There’s an interesting use case for GPU computing written up over at EE Times this week. Uri Tal, founder of Rocketick, an Israeli company that provides GPU-accelerated software for electronic design automation (EDA), authored the article and went into some detail about why GPUs are such great computational engines for doing chip simulations.
First, though, he described why EDA applications are not so great when running on CPUs. Most of it centers around the lack of data locality these applications exhibit. CPUs rely heavily on large caches to avoid the considerable latency costs of accessing main memory. But since EDA data sets are too large to fit into cache and the application’s access pattern is somewhat random, memory bandwidth becomes a bottleneck. And since chip designs are getting larger and more complex, a cache-based architecture probably won’t be able to catch up.
Not so for GPUs, which are built with data parallelism in mind and are hooked to graphics memory (GDDR5) that provide higher bandwidth than CPU grade memory. Writes Tal:
GPU’s are perfectly suited for data-parallel algorithms with huge datasets. In the most recently developed GPUs there are more than a thousand processing cores, organized in SIMD groups. All that is required is that you launch several million short-lived independent threads that need not communicate with each other. The memory latency can be perfectly hidden by switching between “waiting” threads to “ready” threads very efficiently. Instead of optimizing for the latency of the single thread, optimization is for throughput – the number of threads that can be processed in specific time duration.
But getting the EDA to take advantage GPUs is not a slam dunk. It rests on being able to parallelize the application such than dependencies between all the threads are minimized. Tal said they had to redesign both the EDA software structure and the underlying algorithms to make that happen.

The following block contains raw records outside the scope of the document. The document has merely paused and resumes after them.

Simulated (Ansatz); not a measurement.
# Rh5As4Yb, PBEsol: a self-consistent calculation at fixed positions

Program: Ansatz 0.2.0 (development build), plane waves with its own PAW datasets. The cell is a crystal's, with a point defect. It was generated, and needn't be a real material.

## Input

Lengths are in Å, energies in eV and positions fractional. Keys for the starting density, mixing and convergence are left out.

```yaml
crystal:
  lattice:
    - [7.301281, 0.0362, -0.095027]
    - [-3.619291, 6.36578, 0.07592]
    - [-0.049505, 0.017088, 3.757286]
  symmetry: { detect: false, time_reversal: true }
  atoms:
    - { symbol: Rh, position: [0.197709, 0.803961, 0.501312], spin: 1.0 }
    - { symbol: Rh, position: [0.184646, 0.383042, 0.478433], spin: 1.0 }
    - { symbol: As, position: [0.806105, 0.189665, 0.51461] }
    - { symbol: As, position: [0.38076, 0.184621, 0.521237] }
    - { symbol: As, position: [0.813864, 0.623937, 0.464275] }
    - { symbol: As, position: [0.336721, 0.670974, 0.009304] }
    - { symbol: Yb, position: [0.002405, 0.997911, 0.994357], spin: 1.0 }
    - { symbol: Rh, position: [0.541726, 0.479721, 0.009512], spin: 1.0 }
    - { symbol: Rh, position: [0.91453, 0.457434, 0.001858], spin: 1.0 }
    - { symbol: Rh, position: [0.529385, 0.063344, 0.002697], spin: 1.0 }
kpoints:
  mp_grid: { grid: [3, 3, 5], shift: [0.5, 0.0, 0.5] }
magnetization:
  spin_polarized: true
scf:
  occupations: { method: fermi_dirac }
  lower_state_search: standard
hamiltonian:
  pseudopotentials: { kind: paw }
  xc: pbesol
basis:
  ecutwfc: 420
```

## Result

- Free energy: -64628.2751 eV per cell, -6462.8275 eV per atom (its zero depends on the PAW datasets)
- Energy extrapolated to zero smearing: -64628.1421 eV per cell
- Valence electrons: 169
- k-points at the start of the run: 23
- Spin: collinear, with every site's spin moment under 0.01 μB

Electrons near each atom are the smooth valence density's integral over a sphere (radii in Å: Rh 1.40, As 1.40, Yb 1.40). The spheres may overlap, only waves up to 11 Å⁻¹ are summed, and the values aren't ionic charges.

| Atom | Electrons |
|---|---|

According to him, the redesign paid off, resulting in chip simulations that ran 10 to 30 times faster. Better yet, the Rocketick software can run on multiple GPUs and will automatically deliver more performance as newer, bigger, and quicker GPUs are rolled out.
Although not mentioned in Tal’s writeup, it’s worth mentioning that NVIDIA uses GPU-accelerated tools to design and verify its own hardware. Back in 2010, at least, NVIDIA was using Agilent software as part of their chip design workflow, employing a small in-house GPU cluster. At the time, the GPU maker was evaluating Rocketick’s offering and the early results looked “promising.”